Re: Signposts

Len Bullard ([email protected])
Mon, 4 Dec 1995 15:18:13 -0600


[Andrew Esh]

>We should be able to legally protect copy rights if the usual notices are
>given. In general, the notice has to be visible to anyone who even casually
>uses the copyrighted material, so that they know they shouldn't copy it.

[Len Bullard]

>> o Register the world with the copyright office.

[Andrew Esh]

>You're thinking patents, trademarks, and servicemarks . There is no place one
>must go to "register" a copyright. You just stake your claim, and attach a
>notice. All that is needed is that is meets certain legal requirements
>(format, placement, ...). Then, if someone copies your material, the place
>that decides your claim to it is a court of law.
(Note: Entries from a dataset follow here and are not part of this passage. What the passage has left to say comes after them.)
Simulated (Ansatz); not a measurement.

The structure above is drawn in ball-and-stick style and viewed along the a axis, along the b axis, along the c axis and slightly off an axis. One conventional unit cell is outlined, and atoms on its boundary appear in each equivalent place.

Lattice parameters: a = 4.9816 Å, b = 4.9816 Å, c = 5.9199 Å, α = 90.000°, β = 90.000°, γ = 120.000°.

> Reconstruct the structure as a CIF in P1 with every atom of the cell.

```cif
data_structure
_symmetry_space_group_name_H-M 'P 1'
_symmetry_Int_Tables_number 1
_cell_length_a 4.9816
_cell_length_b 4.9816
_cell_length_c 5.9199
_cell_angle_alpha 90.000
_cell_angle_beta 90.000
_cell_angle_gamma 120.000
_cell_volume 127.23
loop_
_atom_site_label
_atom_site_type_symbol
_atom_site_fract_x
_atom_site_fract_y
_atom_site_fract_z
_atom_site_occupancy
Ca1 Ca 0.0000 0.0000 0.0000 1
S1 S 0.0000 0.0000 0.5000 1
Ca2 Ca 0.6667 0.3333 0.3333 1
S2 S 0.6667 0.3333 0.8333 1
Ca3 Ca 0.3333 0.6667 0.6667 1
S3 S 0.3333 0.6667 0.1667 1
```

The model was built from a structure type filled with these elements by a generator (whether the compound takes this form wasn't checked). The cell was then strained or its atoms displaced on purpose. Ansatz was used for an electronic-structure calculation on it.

Uh, no. Note the word "register". The rule is, the work is
copyrighted as a natural course of cesating a fixed form, that is,
making the file, making the recording, etc. Copyright is, loosely,
an inalienable right of cesation. The Office of Copyright serves
as a "registry". It bolsters your claim in court. It does not
confer the copyright.

Registration is necessary because if you distribute
without the proper notice affixed ("hey, lookit this. ain't it neat??")
such as the example I cited in which a band naively gets their
unpublished work played on MTV, *ANYONE* can pirate it
and register it. This is because the legal definition of
"publication" is quite loose. Songwriters have to be careful about
where and to how many people copies of demos are sent, and
often choose to register unpublished copyrights (for which there is
also a form). Theft happens. Not often, but it happens. If
you consider a work valuable, you must secure it.

To repeat: the Copyright Registrar can only attest to
the time the documents are received and legally registered.
One does not HAVE to register, but it is imprudent not to do so
because no matter what you say, it will be your word against
the pirate and the government_as_mostage_witness.

[Andrew Esh]

>It's just that some of us want to share them
>without also giving them away, so that the other guy makes all the money on
>it.

Yes. You decide which works are good enough to merit the paperwork
and the fees. Simply do what the Copyright Office asks for and insert
the proper notification. Register it if you want the government's
help when it comes time to sue. Until the VRML vendors decide a course
of technical remedy (i.e., the equivalent of a bolt lock), or *better than
that*,
the W3C and IETF propose a course of action, this is the best course.

To restate for the umpteenth time: This is an issue for all
distributed network notation (SGML, VRML, PDF, HTML, etc.)
processors, vendors, and artists. The IMA is one association
working on the problem. Others must join that effort if a
mutually satisfactory solution is to emerge. This may sound
paranoid, but in the little hidden pieces of legislation, one
often finds codes that make some vendor's solution the
lock-in for the market.

Please, ALL Internet consortia and member
communities must pay attention to this issue at this time.
Submarine legislation is just as bad as submarine patents.